I've seen Gladiator half a dozen times now -- thrice on a big screen and thrice on DVD -- and it gets me deeper in the gut every time: By the time Maximus whispers his final words, assuring Lucilla that "Lucius is safe," I'm starting to sniffle. By the time Juba is reverently burying Maximus's totems of his wife and son, I'm bawling. I'm not a gal turned off by big, bloody, rousing action flicks -- they are, indeed, among my favorite kinds of films -- nor am I one to look for the squishy soppy stuff in a manly movie -- I mostly can't stand that girly shit. But every time I watch Gladiator, I'm less taken with the admittedly incredible action sequences and more struck by the quiet, ardent, even reverent heart at its core, one that beats for the love of family.
It's a heart that beats true that makes Gladiator so rousing -- with a lesser actor to lead us through the emotional journey of Maximus Decimus Meridius, Gladiator's hero, the film would have been little more than a bloody action movie with a mawkish overlay. Russell Crowe well earned his Best Actor Oscar for this performance -- it is perhaps the single factor that will earn the film a reputation for greatness, and will perhaps quell the charges by some critics of the film who called it little more than a glorification of revenge. (But probably not.)
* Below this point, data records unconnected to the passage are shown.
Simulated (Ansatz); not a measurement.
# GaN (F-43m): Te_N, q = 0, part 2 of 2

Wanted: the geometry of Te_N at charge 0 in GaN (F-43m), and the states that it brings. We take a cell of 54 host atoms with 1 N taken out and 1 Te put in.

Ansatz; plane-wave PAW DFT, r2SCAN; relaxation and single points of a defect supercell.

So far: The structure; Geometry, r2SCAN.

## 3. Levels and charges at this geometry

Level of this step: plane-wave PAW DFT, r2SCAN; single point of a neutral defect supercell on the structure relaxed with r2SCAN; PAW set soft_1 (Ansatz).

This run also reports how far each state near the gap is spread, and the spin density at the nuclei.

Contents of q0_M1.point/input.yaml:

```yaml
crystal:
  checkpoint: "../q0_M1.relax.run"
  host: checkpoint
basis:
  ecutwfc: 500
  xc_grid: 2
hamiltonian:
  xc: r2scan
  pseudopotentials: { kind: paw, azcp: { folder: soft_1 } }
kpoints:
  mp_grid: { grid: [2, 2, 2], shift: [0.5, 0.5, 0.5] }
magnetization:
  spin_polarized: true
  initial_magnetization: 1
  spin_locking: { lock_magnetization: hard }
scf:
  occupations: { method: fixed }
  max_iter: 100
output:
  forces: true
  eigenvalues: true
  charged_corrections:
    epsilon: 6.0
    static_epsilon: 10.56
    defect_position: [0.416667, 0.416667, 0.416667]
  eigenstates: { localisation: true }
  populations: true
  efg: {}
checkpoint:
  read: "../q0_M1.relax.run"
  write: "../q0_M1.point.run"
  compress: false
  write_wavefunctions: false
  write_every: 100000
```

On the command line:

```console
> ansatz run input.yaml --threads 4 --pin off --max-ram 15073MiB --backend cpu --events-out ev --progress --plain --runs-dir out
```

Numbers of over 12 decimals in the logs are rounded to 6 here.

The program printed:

Maximus -- commander of the Armies of the North, general of the Felix Legions -- wants nothing more than to go home to his Spanish farm, to his wife and young son, after too many years away, fighting for the glory of the Roman Empire. But other familial obligations tear at him: the emperor, Marcus Aurelius (Richard Harris: Grizzly Falls), whom Maximus loves like a father, who calls Maximus the son he should have had, begs the general to assume the mantle of power the dying emperor will soon shrug off. The caesar will not allow the empire to pass to his son, Commodus (Joaquin Phoenix: Return to Paradise), who is "not a moral man," the emperor knows, a deficiency the blame for which he lays at his own feet, for being a poor father.
A sense of honor and duty to family is what drives Gladiator, not a desire for revenge. Yes, Commodus is responsible for the horrendous murders of Maximus's wife and son, which tears Maximus to his very core -- before their deaths, he begs in his prayers to his ancestors to whisper to his wife and son that he lives only to hold them again; after their murders, his recklessness seems less indicative of an all-consuming drive for vengeance than it does a courting of death to speed him to his beloveds in the Elysium Fields, the Roman afterlife. But Commodus also murdered his father the emperor before the emperor's wishes for the transfer of power could be known -- Commodus's act deprived not only Maximus of his father figure but Rome of its father-protector, one who truly had the best interests of the people of Rome at his heart, unlike Commodus, who craves only power and respect in his falsely inherited emperorship, even if it must be taken by trickery. For Maximus to set this right -- by removing Commodus from the throne and handing power back to the Senate, which was Aurelius's dying wish -- is to set the "family" of Rome right.
Powerful and loving family bonds provide the strength Maximus needs to triumph here -- bonds between himself and his murdered wife and child, himself and Aurelius, himself and the very concept of Rome -- and the perversion of those same bonds are Commodus's weaknesses: the failed relationship with his father; the twisted relationship with his sister, Lucilla (Connie Nielsen: Mission to Mars), whom he demands give him an heir, his heir; and the threatened relationship with Lucilla's son, Lucius (Spencer Treat Clark: Arlington Road), the current heir to the throne, of whose life Lucilla lives in fear. Commodus believes he is dedicated to his family, he believes the people of Rome love him because he is "their father," but he's loyal only to himself, and his selfishness will be his downfall.
Maximus is, in many ways, a similar man to The Insider's Jeffrey Wigand, Crowe's most recent role before Gladiator (and the one for which he deserved an Oscar even more). Both devoted to their families, they are men of conscience initially torn between the people they love and dedication to a larger cause... and the loss of their families only renews that dedication. Maximus, at least, is reunited with his wife and son at the end, in a resolution that is the film's only possible happy ending.
The really ironic thing, of course, is that it's me, the atheist, who's always crying her eyes out over the prospect of Maximus joining his family in a mythical afterlife. But that's the power of a wonderful film: if it's true to the big, important ideas, like love and honor, it can cheat on the little ones.